Even a top IT contractor recruitment agency like us needs your help to get IR35 reform-ready
It’s hard to remain credible when your actions repeatedly contradict prior commitments.
From the advanced pages of the business playbook, this tenet is not. Nonetheless, it’s something HMRC is failing to grasp with IR35, frustrating recruiters like us and just about everyone else we do business with, writes Colin Morley, director of Harvey Nash plc.
Earlier this year, HMRC assured businesses and contractors that it would not take a targeted approach to enforcement of IR35. The Revenue has also said, in relation to upcoming changes to IR35 in the private sector, that it would ‘not be targeting historic cases.’
The GlaxoSmithKline case clearly shows that HMRC has broken both of these commitments.
A new approach to IR35 enforcement?
It is becoming increasingly apparent that the taxman’s new approach to enforcing the regulation involves little more than identifying big businesses in sectors heavily reliant on contractors, and issuing blanket notices to all potential targets.
Like a ram butting its head against a wall, HMRC seems determined to charge ahead with this targeted strategy, regardless of the harm it inflicts upon itself. With its poor tribunal record of eight IR35 losses and just one win, it could be that HMRC will end up with even more egg on its face than it got from its disastrous campaign against the BBC.
This is why -- more and more, and despite claims that industry is looking to the tax office for guidance, it must come down to the private sector to get its own house in order without reliance on the Revenue.
How our 350 contractor engagers are responding to IR35 reform
So it’s reassuring that out of the over 350 contractor end-clients we invoice in the UK , the vast majority are putting in place IR35 actions plans. They are understanding who their contractors are and how they are engaged. They are also using this as an opportunity to make sure they are adhering to all UK legislation -- the MSC rules and Criminal Finance Act for example.
This majority are looking, right now, at the working practices of their contractors and what would happen, in practice, if there was a client-led disagreement process put in place. The conversations taking place involve IR35 keywords like ‘reasonable care’ and ‘best practice,’ notably where clients are in dialogue with their contractors to clarify their position as inside IR35, or outside IR35, based on a variety of factors, notably Substitution. Where substitution clauses, among others implying a business to business relationship are in play, there is determination to ensure the relationship is clearly one of client and contractor, not master and servant, As to those end-users who aren’t engaging with us, they simply say they’re looking into private sector IR35 reform themselves, and don’t require any outside input at this time.

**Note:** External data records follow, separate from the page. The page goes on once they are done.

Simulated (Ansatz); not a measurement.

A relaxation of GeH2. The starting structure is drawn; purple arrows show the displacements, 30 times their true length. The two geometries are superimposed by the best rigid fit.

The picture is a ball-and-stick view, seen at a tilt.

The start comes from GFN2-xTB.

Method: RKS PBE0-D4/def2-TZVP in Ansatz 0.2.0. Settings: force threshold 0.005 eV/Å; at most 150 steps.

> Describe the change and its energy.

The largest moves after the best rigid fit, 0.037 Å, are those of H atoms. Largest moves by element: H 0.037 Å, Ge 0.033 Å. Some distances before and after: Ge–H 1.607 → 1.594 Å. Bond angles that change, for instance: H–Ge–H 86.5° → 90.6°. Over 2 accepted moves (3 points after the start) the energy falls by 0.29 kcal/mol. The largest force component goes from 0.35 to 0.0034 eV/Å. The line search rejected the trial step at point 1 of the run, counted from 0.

Enough of them. How about you?
But just because the vast majority of end-users are taking steps to get IR35 reform-ready, or at least heading in the right direction, it doesn’t mean the vast majority of contractors are ready to go too. Are you, right now, fully prepared for an IR35 Status Determination Statements? Your likely answer from what we are seeing at the coalface? Probably not.
Remember, if you’re a UK limited company contractor providing services to a company (and even if that company is ‘small’), the chances are you are now at potential risk of falling under IR35. Perhaps your client has, by and large, treated you as just another of their employees in all but name. Maybe they know they can’t boss you about but don’t know they may have to accept a substitute just because it’s contractual? Or perhaps they’re ok with substitution, and you having other clients, but insist that they control your place and hours of work.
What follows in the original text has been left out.